Thanks Blake for writing about my favorite narrative film made since
Bresson stopped making films. Unfortunately, "Three Times" was my
first Hou, since then I also watched "Cafe Lumiere", on DVD, and I
love that too. Hou offers a revolutionary approach to cinema, he uses
the camera, light, characters, etc. to create an experience so
different than others that his art is not cinema by my previous
definitions.
I was in love with the film throughout, despite the obvious discomfort
in the theatre during the second part, I was not capable of following
what happened as a story, being too immersed in watching the
compositions and the camera movements...
The differences between the parts is unimportant, or very important,
depending on which way you look at it. They prove that Hou simply does
not care about being consistent in terms of "narrative style", rather,
he is looking for a continuity in vision, and the differences between
the parts forces us to concentrate on that, which makes the work both
courageous and personal.
Please don't think I was only following the abstract form, though I
could not keep my eyes from wondering around the frame, or paying
close attention the the moments when the cuts happen; there is a new
sense of "realism", a word I hate but find useful at the moment, only
available in Hou's films. His vision requires a new way of looking at
acting, or creating stories, or framing events, and that inevitably
leads to a new form of reality, unheard of before, and a new form of
experiencing events.
"Cafe Lumiere" would be boring to many since it really tells nothing,
or not much, in the specific sense, but the film goes up and down
between love/hope and lovelessness/hopelessness (dividing the film to
three, in one way of looking), creating an emotional experience, very
much tied to the belief in vision, the immaterial materiality that
Fred expresses (which Brian simply doesn't get).

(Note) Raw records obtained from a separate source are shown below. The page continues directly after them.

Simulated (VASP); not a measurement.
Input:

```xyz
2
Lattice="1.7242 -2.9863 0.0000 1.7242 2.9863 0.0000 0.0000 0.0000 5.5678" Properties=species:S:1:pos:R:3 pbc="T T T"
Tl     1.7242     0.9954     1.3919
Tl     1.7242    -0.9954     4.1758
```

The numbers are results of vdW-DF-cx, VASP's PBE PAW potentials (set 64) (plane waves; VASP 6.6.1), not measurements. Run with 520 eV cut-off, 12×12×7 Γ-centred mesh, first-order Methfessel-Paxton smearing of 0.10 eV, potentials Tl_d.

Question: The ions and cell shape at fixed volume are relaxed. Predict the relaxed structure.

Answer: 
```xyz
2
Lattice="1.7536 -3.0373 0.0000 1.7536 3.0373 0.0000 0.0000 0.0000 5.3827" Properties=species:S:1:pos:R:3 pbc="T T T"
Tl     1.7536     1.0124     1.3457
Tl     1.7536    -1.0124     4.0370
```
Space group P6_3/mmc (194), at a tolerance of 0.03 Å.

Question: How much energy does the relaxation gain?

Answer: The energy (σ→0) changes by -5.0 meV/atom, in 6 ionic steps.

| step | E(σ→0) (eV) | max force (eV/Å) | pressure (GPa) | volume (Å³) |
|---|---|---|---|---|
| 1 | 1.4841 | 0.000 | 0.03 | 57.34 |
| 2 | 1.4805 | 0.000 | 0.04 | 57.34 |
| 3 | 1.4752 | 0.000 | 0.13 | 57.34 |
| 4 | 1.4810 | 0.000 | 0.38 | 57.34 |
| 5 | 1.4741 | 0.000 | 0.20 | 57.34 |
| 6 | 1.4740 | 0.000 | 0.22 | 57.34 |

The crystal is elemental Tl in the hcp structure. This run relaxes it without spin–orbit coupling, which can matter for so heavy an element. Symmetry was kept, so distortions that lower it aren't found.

I cried a lot during the scene in "Cafe Lumiere" when the daughter
tells the mother she is pregnant and will keep the baby, it is about
the whole human suffering and courage, just as everything else in Hou
is about something greater than it is, thanks to his supernatural vision.
If there was no other indication of Hou's taste, there would be the
credits, that I couldn't take my eyes off watching both films, they
are masterpieces of abstract form in their own right, especially since
I can't read what it says there.
Hou's cinema simply is sublime, a word I don't like using very often.